Understanding brms syntax using |<ID>| and how that affects correlation

Hi all,

I’m looking to get a deeper understanding of the hierarchical linear model I’ve built in brms to see if there’s any way I can improve it / to see if it’s doing what I think it’s doing. To describe the model and data, I have a variable, CHG, which I assume changes as a function of plasma concentration, PKCONC, and visit, AVISIT, for a series of subjects, who all have unique SUBJIDs.

For anyone trying to get a better sense of the data, PKCONC and CHG are both continuous variables, while AVISIT is categorical and can take on one of two values, “Visit 1” or “Visit 2”.

I started with a simple model bf(CHG ~ 1 + PKCONC + (1 + PKCONC | SUBJID) (full code below) which to me means that I’m estimating a population level intercept and slope (as a function of PKCONC) and that I’m also estimating individual level intercepts and slopes (as a function of PKCONC), for each individual (each unique SUBJID). I then tried a bunch of other variations on that theme, and selected the best model using LOO-CV and WAIC.

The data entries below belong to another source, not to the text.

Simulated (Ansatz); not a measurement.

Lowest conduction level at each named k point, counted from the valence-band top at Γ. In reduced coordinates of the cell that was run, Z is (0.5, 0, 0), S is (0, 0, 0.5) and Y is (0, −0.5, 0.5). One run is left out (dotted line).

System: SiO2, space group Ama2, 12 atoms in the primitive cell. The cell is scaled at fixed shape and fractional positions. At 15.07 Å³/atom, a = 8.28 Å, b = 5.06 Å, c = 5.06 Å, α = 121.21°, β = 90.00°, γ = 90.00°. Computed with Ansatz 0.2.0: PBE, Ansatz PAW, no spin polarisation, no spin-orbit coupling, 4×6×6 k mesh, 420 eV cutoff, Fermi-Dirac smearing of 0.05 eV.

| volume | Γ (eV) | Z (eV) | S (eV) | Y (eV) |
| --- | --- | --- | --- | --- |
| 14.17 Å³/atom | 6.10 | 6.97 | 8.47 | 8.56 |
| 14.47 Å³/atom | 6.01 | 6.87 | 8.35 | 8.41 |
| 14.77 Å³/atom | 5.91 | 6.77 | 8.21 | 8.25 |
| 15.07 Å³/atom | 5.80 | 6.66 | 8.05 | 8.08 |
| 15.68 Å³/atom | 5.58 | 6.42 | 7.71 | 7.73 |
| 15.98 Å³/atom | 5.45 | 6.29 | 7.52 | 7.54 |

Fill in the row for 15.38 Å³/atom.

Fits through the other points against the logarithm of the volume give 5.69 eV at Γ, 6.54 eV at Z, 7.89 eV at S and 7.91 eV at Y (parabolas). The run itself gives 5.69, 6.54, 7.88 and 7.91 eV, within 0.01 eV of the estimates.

# Define the model formula
base_formula <- bf(CHG ~ 1 + PKCONC + (1 + PKCONC | SUBJID)) 

# Fit the model using the brm function
base_fit <- brm(base_formula, 
                data = qtc2, 
                family = "gaussian", 
                cores = 4, 
                chains = 4, 
                file = "base", 
                save_all_pars = TRUE)

The final model was bf(CHG ~ 1 + PKCONC * AVISIT + (1 + PKCONC * AVISIT | SUBJID) with a standard deviation estimated for each visit level (below) but I’m wondering if I should use a different syntax to specify the IDs following here. Would it make sense to instead use CHG ~ 1 + PKCONC * AVISIT + (1 + PKCONC * AVISIT | gr(SUBJID, id = "i")), and how does this structurally change the model (I’m assuming that it now treats data for each SUBJID as correlated)?

final_fit <- brm(bf(CHG ~ 1 + PKCONC * AVISIT + (1 + PKCONC * AVISIT | SUBJID), 
                     sigma ~ AVISIT),
           data = qtc2,
           family = gaussian(),
           # prior = NULL, 
           prior = c(set_prior("normal(0, 1)", class = "b"), # Fixed effects, usually small, around 0 
                     set_prior("exponential(1)", class = "sd"), # Random effects standard deviations, usually not very uncertain 
                     set_prior("lkj(1)", class = "cor")), # Random effects correlations, not a ton of correlation to be expected 
           warmup = 4000, 
           iter = 8000,
           chains = 4,
           control = list(adapt_delta = 0.99),
           cores = 4) #, 
           # file = "final_fit")

Would it be syntactically better to instead group the individuals by ~ x + (1 | gr(subject, by = x)) or am I totally off the mark on that one?

Thank you very much and I really appreciate the package.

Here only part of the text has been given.